The Ambiguity of Freelancing
When you meet someone new, one of you will ask the question “What do you do?” I don’t think many people are that interested in the answer though: they’re really asking how you make your money (and therefore get a clue to how little you’re worth). This trite question has become so ingrained in us as a conversation opener that it’s hard to avoid and with my recent changes, I’ve been answering this question a lot.
“Freelance web designer” either meets with fascination or a look of terminal blankness (it might be bordeom, it’s sometimes difficult to tell). Observant conversation partners pick up on the “Freelance” part and their next comment is usually “Oh, it must be lovely working when you choose to.” Of course.
The trouble with freelancing is that while it gives you the flexibility to work how and when you choose, that’s only true when (a) you actually have some work and (b) people give it to you when you expected it.
In October I barely earned enough to cover my expenses. This was partly due to the timings of invoice payments and partly because I was focussed on moving house. Undeterred, and knowing that I would get paid eventually in November, I continued to do work for my small network of referrals. But, disaster: the first job, a six day design project, didn’t materialise. As I obviously couldn’t sit around twiddling my fingers waiting for work, I took on other projects and brought forward some other work I had committed to. No problems there, plenty to keep me occupied.
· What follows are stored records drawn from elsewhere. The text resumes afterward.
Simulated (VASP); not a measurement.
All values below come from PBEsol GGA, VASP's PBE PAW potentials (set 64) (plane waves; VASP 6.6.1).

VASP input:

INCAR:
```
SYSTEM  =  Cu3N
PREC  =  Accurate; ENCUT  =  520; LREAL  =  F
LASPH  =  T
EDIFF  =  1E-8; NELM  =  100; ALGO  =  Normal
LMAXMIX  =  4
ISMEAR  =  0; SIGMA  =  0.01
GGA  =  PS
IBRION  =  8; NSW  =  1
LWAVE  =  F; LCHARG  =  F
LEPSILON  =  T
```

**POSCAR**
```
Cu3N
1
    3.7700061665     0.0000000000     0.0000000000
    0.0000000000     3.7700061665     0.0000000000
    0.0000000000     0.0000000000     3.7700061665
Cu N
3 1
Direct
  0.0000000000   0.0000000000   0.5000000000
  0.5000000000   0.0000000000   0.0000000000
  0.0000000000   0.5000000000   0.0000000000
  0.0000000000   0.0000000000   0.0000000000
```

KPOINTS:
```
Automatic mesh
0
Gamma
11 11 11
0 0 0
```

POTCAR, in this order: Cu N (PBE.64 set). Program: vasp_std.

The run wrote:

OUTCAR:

As a courtesy I emailed the project manager of the prospective design job to say that due to the delays and the uncertainty of knowing when I would be given that work, I could no longer guarantee I would be available to do it. Unsurprisingly, he wasn’t happy. But what did he expect? He didn’t deliver the work when he said he would and I had already scheduled my month around doing his 6 days work first. But… this was a new client and the project was potentially worth more further down the line and also as a good portfolio entry. With the benefit of hindsight, I now realise what I did next was probably not the best idea: I offered to work evenings and weekends to achieve his original deadline.
I do not mind hard work and I recognise that I need to invest a lot of time into this new venture if I am to succeed. But this was crazy, even by my standards. I think I ended up doing six weeks work in about four weeks, working on four different projects. I was, and still am, exhausted.
This design project also turned out to be my first “nightmare client” experience as a freelancer. I’m familiar with these creatures of the dark having dealt with same in my previous work lives. The problem was that I was working three steps removed: I reported to the project manager at the agency, he then reported to a partner publisher, and they worked directly with the client – a client who clearly were a committee and who could not agree on anything. The contradictory feedback I received was absurd and resulted in four rounds of amendments where I had only quoted for one.
I try as much as I can to “get things right first time” – it’s my overall philosophy. So the most frustrating aspect of this project was that the earliest work I gave them was much closer to what they wanted than the later revisions! This suggests that the client were not being guided very well but I can only guess as to what happened in those meetings.
So what’s the upshot of all this? Well, I’ve certainly learned a lot and I’ll be doing some things differently in future:
- I won’t promise things I can’t reasonably deliver, however tempted by the financial rewards
- My quotes will be far more detailed and I’m considering removing amendments as a line item and simply adding “Amendments will be charged at my hourly rate.” I know from previous experience that this is often enough to focus clients on providing better, consistent and unified feedback
- I need a better routine because the late nights, late starts (due to late nights) and working weekends have done nothing for my health or social life
- Finally, I need to remember to get away from the computer as much as possible. It’s becoming too much a part of my life and while that’s inevitable to a degree, I need a better balance.
So, is it lovely to work when you choose? Only when your choices don’t rely on the actions of other people.